I don't understand what you guys are arguing about. You are both right. You need compute power to be able to do your visibility testing, culling. It's also true that you need an SSD that's fast enough to be able to read blocks of data for models and 8k textures very quickly. Each model had up to four 8k textures, by the description. There's a ton of texture data being moved. Is the Series X fast enough to stream in all that texture data? We have no idea because they didn't run it on series x and they didn't give any metrics. It's definitely possible that slower drives would have to live with 4k textures in place of 8k textures etc. We don't know yet
Maybe PS5 doesn't have to worry about mip selection because it's just fast enough to load textures in. Maybe a slower SSD on a PC, or some other device would have to live with 4k or 2k textures. Maybe Xbox will stream in a lower resolution textures then blend and swap to the high resolution texture if it arrives a frame late (that is how they described sampler feedback streaming). We don't know if the scenes on ps5 were pushing io in a way that the series x ssd couldn't handle.
For me like, I'm trying my best to separate what could be I/O and what could be compute.
and when I think of compute we have been doing 4K graphics on lesser hardware. So most people just think it's an I/O problem.
See Xbox One X for instance. Most people are willing to trade resolution for more graphics detail.
But they misunderstood why they don't respect 4K resolution and it's because of the following reason:
To obtain 100% raster efficiency, one must have a triangle/pixel coverage of 1 triangle per 16 pixels.

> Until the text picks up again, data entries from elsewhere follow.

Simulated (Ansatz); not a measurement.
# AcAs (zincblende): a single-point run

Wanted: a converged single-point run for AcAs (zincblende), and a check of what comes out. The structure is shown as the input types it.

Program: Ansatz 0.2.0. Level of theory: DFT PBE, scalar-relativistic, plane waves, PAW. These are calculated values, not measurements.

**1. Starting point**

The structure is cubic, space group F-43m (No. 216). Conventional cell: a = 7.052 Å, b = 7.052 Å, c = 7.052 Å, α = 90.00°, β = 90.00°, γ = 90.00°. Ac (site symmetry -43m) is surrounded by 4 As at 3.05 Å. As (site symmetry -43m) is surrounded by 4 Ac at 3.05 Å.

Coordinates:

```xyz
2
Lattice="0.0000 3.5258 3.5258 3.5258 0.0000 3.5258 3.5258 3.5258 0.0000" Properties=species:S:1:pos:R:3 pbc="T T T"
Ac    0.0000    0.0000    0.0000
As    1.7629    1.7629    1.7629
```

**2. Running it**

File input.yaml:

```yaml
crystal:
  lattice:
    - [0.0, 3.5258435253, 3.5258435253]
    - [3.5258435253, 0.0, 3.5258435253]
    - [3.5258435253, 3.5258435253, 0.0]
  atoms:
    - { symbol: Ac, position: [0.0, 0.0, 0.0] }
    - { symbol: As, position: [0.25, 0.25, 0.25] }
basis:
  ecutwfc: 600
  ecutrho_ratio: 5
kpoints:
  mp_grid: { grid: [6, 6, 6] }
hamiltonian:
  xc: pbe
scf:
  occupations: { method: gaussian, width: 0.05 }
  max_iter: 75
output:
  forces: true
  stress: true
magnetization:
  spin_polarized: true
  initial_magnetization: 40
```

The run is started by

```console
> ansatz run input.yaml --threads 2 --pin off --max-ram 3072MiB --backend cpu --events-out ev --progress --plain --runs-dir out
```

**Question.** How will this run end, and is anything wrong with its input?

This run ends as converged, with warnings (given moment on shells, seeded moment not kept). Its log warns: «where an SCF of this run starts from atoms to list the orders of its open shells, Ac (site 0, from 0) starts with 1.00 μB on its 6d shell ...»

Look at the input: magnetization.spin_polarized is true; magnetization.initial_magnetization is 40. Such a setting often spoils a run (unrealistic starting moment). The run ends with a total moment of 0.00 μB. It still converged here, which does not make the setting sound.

This means, resolution be damned, high or low, when you move up to 4K or down, the ratio of triangles to pixels are roughly the same. The only thing that changes is aliasing quality.
But because Fixed Function hardware is still so fast, even with older weaker harder we are capable of doing this, all we need is bandwidth to feed the fixed function units.
It would appear that 32 ROPs on X1X was just sufficient enough.
So you see 6TF isn't a lot of power, the power came from Fixed Function units. The 6TF of compute was augmenting and adding complexity to the FF pipeline.
And when we look at the memory footprint, the textures are still 4K in size however and make up a majority or the streaming bandwidth required and the capacity in memory. With normals, mips etc. And textures take up vastly more footprint than vertex meshes.
When you match mesh with textures the mesh size needs to inflate by nearly 16x the amount.
So the question becomes, was streaming the issue for rendering unlimited detail technology? Or that fact that we didn't' develop the technology to get away from fixed function hardware.
The obvious limitation for no unlimited detail for today is not I/O. Because even with a 100GB/s SSD speed, you'd croak trying to work with subpixel triangles and single pixel triangles on any FF hardware pipeline. The problem is exponential.
That was the limitation, and by moving that limitation over to compute and away from Fixed Function, now you are looking at largely how much compute power you have to draw the screen.
Which means the I/O portion of it, actually worked within the realms of what we have already.
It was the rendering method.
So with 12 GB of memory, a slow 100MB/s drive, 4K textures and a huge buffer period, they still managed a high fidelity 4K game at 60fps. Virtually streamed.
They only thing missing was not the textures, but the triangle meshes. And it's not because FF hardware isn't capable of producing a lot of triangles or culling them, but because it croaks exponentially worse once it drops below a specific triangle/pixel emission output.
Triangle meshes shouldn't inflate the size to 500x more I/O requirement.
But if Gears 5 moved to unlimited detail and added in 4K meshes to match those 4K textures. Removing the mips, lod, normals etc. They should have capacity and more than enough to hold those denser meshes.
But the compute power would not nearly be enough to do 4K anymore. It will be significantly less, like 1080p to 1440p or even worse than that.
Thus I believe the I/O from Sony is largely spent streaming in the 8K textures and 16K shadowmaps.
so 8K textures are 4x more size than 4K textures. 16MB per texture vs 67MB per texture without compression. And that's the whole texture, not the streaming texture from drive.
These SSD drives are capable of a shit ton more and that's why they wanted to showcase it could even handle movie quality assets.